Most hiring managers in drug delivery can tell you whether a candidate knows their formulation platforms. Far fewer can tell you, after an interview process, whether that candidate will actually close business. The two questions require entirely different assessment approaches, and conflating them is one of the most consistent hiring mistakes we see in commercial recruitment across the CDMO space.
The result is interview processes that produce technically credible hires who struggle in front of customers, lose deals in the middle of long sales cycles, and can't translate scientific knowledge into the commercial conversations that actually move opportunities forward. Assessing commercial candidates in drug delivery properly means designing for both dimensions separately, not hoping the same questions will surface both.
The instinct to lean on technical questions in drug delivery interviews is understandable. The sector has a steep learning curve; candidates need to hold their own with formulation scientists, understand delivery mechanisms, and speak credibly about process development timelines. Hiring managers often feel reassured when a candidate handles these questions well, and rightly so.
The problem is that this reassurance can substitute for rigorous commercial assessment. A candidate who speaks fluently about lipid nanoparticle formulation and one who has spent two years building a pipeline from scratch and closing multi-year development partnerships are drawing on completely different skill sets. The first is a knowledge test. The second requires you to structure the conversation quite differently.
Commercial instinct in a drug delivery context involves a specific set of capabilities: the ability to identify where a prospect is genuinely in their development journey and what that means for the shape and timing of an opportunity; the discipline to qualify properly and not chase noise; the judgement to know when to involve technical colleagues and when to hold the commercial conversation alone; and the persistence to maintain a meaningful presence through a sales cycle that can run to 18 months or longer before a decision is made. None of these surface reliably in a technical deep-dive.
Scenario-based questions work in commercial assessment because they remove the candidate from the safety of their CV narrative and put them into situations that require real-time commercial reasoning. The key is designing scenarios that reflect the actual environment your hire will work in, not generic sales situations.
For drug delivery BD roles, a few formats are particularly useful. The first is the qualification scenario: give the candidate a prospect profile, some background on the molecule and development stage, and ask them to walk you through how they'd qualify the opportunity and what questions they'd want answered before investing real time. What you're listening for isn't the right answer, it's how they think. Do they identify the commercially significant variables (timeline pressure, incumbent partner relationships, budget clarity, internal sponsor strength) or do they go straight to technical capability-matching?

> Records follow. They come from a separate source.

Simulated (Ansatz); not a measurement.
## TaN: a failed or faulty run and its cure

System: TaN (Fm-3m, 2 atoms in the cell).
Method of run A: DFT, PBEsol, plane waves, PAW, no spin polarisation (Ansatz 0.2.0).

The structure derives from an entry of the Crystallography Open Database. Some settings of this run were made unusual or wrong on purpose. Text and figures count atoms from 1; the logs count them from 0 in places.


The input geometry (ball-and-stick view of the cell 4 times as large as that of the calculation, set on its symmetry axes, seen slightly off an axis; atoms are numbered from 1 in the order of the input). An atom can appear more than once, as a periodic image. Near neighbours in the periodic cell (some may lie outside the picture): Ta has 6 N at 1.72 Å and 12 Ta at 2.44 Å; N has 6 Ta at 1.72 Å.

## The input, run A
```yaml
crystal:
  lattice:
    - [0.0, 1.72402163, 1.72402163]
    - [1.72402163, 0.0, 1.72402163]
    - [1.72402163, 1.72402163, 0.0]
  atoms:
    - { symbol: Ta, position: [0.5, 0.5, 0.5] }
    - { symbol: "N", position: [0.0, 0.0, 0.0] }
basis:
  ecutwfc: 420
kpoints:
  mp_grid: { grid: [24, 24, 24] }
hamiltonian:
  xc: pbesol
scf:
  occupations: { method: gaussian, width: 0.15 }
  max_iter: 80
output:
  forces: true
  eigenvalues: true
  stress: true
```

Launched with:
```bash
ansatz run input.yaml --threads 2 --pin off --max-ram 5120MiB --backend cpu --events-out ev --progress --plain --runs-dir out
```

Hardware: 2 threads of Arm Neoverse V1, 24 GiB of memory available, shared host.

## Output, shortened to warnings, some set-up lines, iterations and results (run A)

The second is the stall scenario. The prospect has gone quiet after two strong meetings. The candidate has a compelling follow-up lined up. Ask them what they do next and why. This surfaces pipeline discipline and structured follow-through more clearly than any question about their career history. The candidate who talks about a structured re-engagement plan with a clear purpose for the next contact is behaving differently from the one who sends a check-in email and waits.
A third approach is the multi-stakeholder scenario, which is particularly relevant in drug delivery because the buying group is genuinely complex. Ask the candidate to describe how they'd map stakeholders at a prospect biotech where the scientific founder, the CMC lead, and a recently hired COO all have input on the outsourcing decision, and each has different priorities. How they navigate that tells you a great deal about commercial maturity.
Most commercial roles in drug delivery require a mix of new business development and account management, but the balance varies considerably depending on the organisation and the growth stage. The farmer/hunter distinction matters, and getting a clear answer at interview matters more than leaving it vague and hoping the hire adapts.
The mistake is asking the question directly. "Would you describe yourself as a hunter or a farmer?" produces the answer the candidate thinks you want, not an honest self-assessment. The more useful approach is to build the question into the scenario work and into the candidate's own deal history.
Ask them to walk you through their last three significant wins and their last three significant losses. Where in the sales process did the wins happen, and what were they doing at that stage of the cycle? Which losses kept them up at night, and which did they move on from quickly? A genuine hunter tends to be energised by early-stage prospecting and new relationship-building, and is often candid about where their attention drops once an account is established. A genuine farmer describes their best work in different terms: the depth of relationship built, the expansion of scope over time, the trust that made them the default call when a new project came up.
Neither profile is inherently right for every drug delivery BD role. But knowing which you're hiring before the offer goes out, rather than discovering it six months later, is worth the extra structure in your process. If you're building out a CDMO commercial team, that distinction often maps directly to where the organisation is in its growth cycle.
The most consistent problem with commercial hiring processes is that the assessment framework is assembled retrospectively. After a poor hire, or after a strong candidate is turned down for reasons that weren't clearly articulated, organisations start building clarity about what they actually needed. This works out to expensive learning.
The framework should be built before the job description goes live. That means agreeing, within the hiring team, on the specific commercial behaviours the role requires, how you will test for each of them in process, and what good looks like for each. It also means being clear about the weighting: if pipeline discipline is more critical than new logo generation in year one, that should shape the assessment design, not be resolved by gut feel in the debrief room.
When a candidate presents brilliantly in interview but can't demonstrate the commercial behaviours you've identified as critical, that clarity becomes the decision. It removes the temptation to hire on presentation and hope. It also gives you something concrete to go back to the market with when the search continues, rather than a vague sense that the field wasn't strong enough.
For organisations where the hiring manager is close to the business but less experienced in structured commercial assessment, working with a search partner who understands the drug delivery sales environment can add genuine rigour to this process. Vector Search is designed specifically for senior and specialist hires where the cost of getting the assessment wrong is material.
The best commercial hires in drug delivery combine technical fluency with genuine commercial instinct, and finding them requires an interview process built to test both. Most processes test one well. Designing for both, with the framework agreed before the first CV is reviewed, is what separates organisations that consistently hire well from those that rely on getting lucky.